WASHINGTON, DC 20549

FORM 8-K

CURRENT REPORT PURSUANT
TO SECTION 13 OR 15(d) OF THE
SECURITIES EXCHANGE ACT OF 1934

Date of report: June 1, 2005
Date of earliest event reported: May 25, 2005

CALAVO GROWERS, INC.

(Exact Name of Registrant as specified in Charter)
         
California
(State or Other Jurisdiction
of Incorporation)
  000-33385
(Commission File Number)
  33-0945304
(IRS Employer
Identification No.)

1141A Cummings Road, Santa Paula, California 93060
(Address of Principal Executive Offices) (Zip Code)

Registrant’s telephone number, including area code: (805) 525-1245

Check the appropriate box below if the Form 8-K filing is intended to simultaneously satisfy the filing obligation of the registrant under any of the following provisions:

     o    Written communications pursuant to Rule 425 under the Securities Act (17 CFR 230.425)

     o    Soliciting material pursuant to Rule 14a-12 under the Exchange Act (17 CFR 240.14a-12)

     o    Pre-commencement communications pursuant to Rule 14d-2(b) under the Exchange Act (17 CFR 240.14d-2(b))

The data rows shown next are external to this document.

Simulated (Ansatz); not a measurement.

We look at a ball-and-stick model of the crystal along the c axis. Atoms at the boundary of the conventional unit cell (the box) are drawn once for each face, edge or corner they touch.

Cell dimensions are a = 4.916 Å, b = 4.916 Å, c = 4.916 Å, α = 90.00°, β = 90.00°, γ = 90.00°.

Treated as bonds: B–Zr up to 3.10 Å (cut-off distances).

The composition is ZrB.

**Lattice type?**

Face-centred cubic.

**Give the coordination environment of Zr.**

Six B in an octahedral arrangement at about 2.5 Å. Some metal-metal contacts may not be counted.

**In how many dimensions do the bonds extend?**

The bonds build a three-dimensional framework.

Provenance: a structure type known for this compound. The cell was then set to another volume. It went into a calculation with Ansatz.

     o    Pre-commencement communications pursuant to Rule 13e-4(c) under the Exchange Act (17 CFR 240.13e-4(c))

 
 

 


 

Item 5.02. Departure of Director or Principal Officers; Election of Directors; Appointment of Principal Officers

  (d)   On May 25, 2005, Mr. Egidio Carbone, Jr. was appointed to Calavo Growers, Inc.’s (the Company) Board of Directors to serve as a Director of the Company for the term expiring on the date of the Company’s Annual Meeting in 2006. Mr. Carbone served as the Company’s Vice-President, Finance from 1980 till his retirement in 2002.
 
      There was no arrangement or understanding pursuant to which Mr. Carbone was appointed as director, and there are no related party transactions between the Company and Mr. Carbone. The Company believes that Mr. Carbone is an independent director.
 
      Pursuant to Mr. Carbone’s appointment to the Board of Directors, Mr. Donald M. Sanders was re-appointed to the Company’s Board of Directors to serve as a Director of the Company for the term expiring on the date of the Company’s Annual Meeting in 2006. In March 2005, Mr. Sanders tendered his resignation as a director to bring the Company into compliance with a listing-qualification notice received in February 2005 from the Nasdaq National Market that requires a majority of the Company’s board to be comprised of independent directors. The Company now believes that 6 out of its 11 directors are independent.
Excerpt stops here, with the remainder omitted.